The Emotional Tank
Let’s look at your emotional tank. Yes, guys, this is about your feelings, but don’t be afraid. I’m not going to make you share your feelings. But I do want you to take a look at your emotional tank. There are many things that impact your emotions—your childhood, your current situation. And what fills your emotional tank may be different from what fills mine. For some of you, getting away from your regular routine or creative expression like painting or music fills your emotional tanks. But some of the greatest things that impact your emotional tank are the people in your life. Think about the relationships in your world. If you have kids, your kids are either filling or emptying your emotional tank. We all love our kids, but they can be very draining to our emotional tanks. Then there are your relationships at work: your boss, your co-workers, and your employees are either filling or draining your emotional tank. There are your relationships in your neighborhood or extended family. They are either filling or draining your emotional tank.
You may be thinking, Whoa, wait, I thought you were talking about our relationships with God. What do our relationships with others have to do with that? Part of loving God first is having people in your life who fill you, who help make you the emotional man or woman God wants you to be. For me, this happens on a couple of different levels. There are “official” levels, like being a part of a small group of guys. These are guys who allow me to be real, who pray for me, and we typically focus on a study or curriculum that is designed to draw us to each other and to God. On a less official level, I have a couple of guys I make sure to spend time with, especially when my emotional tank is low. Now, if I showed you videos of these times, they might not look that spiritual. Do I ask them to pray for me? Absolutely. But if you saw our time together, you would primarily see a couple of guys having lunch and laughing.

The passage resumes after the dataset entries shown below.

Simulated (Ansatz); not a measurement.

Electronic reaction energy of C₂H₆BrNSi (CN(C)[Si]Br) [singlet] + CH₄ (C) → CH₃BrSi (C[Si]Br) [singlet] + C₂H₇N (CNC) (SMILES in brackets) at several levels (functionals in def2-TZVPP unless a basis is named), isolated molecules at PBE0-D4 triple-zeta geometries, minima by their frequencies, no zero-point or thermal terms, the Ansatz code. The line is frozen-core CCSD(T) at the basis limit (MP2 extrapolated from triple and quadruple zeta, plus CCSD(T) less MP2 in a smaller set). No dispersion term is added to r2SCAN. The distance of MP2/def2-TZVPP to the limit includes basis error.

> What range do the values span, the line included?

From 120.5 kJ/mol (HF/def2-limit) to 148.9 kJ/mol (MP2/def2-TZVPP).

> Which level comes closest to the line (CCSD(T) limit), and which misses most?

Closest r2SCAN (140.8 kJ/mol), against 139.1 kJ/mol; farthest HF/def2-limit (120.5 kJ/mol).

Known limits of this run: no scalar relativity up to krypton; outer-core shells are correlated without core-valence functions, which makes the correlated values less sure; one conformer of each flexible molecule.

This is so great for my emotional tank. And when that tank is full, it is one way I give God the best emotional part of me. It is also great for my marriage when my emotional tank is full, because I have something to give Nancie if she needs to make a withdrawal from my emotional tank. Let me show you the difference. If my tank is empty, and Nancie and I need to talk about something difficult like something going on with our kids, I have nothing to draw from, nothing to give. When this is the case, I tend to be frustrated, tired, spent, and empty. If my tank is full, I can dig and talk about how we should handle the situation and not feel completely exhausted or depleted by it. It makes all the difference in the world.
You may be thinking, Are you saying that hanging out with great friends is loving God and great for my marriage? YES, but with this one bit of caution: You have to know without a shadow of a doubt that these people want your relationship with God and your marriage to win. Almost no one ever divorces in isolation. They find people to agree that divorce is the answer. The same is true for most strong marriages. People living in isolation do not have dear friends who want them to win in every sense of the word. Find people who want your relationship with God and your marriage to win, and spend intentional time with them. This really helps keep your emotional tank full, and it’s a great way to truly love God first. And not only are you able to give God your best emotional you, but you can give the same thing to your spouse.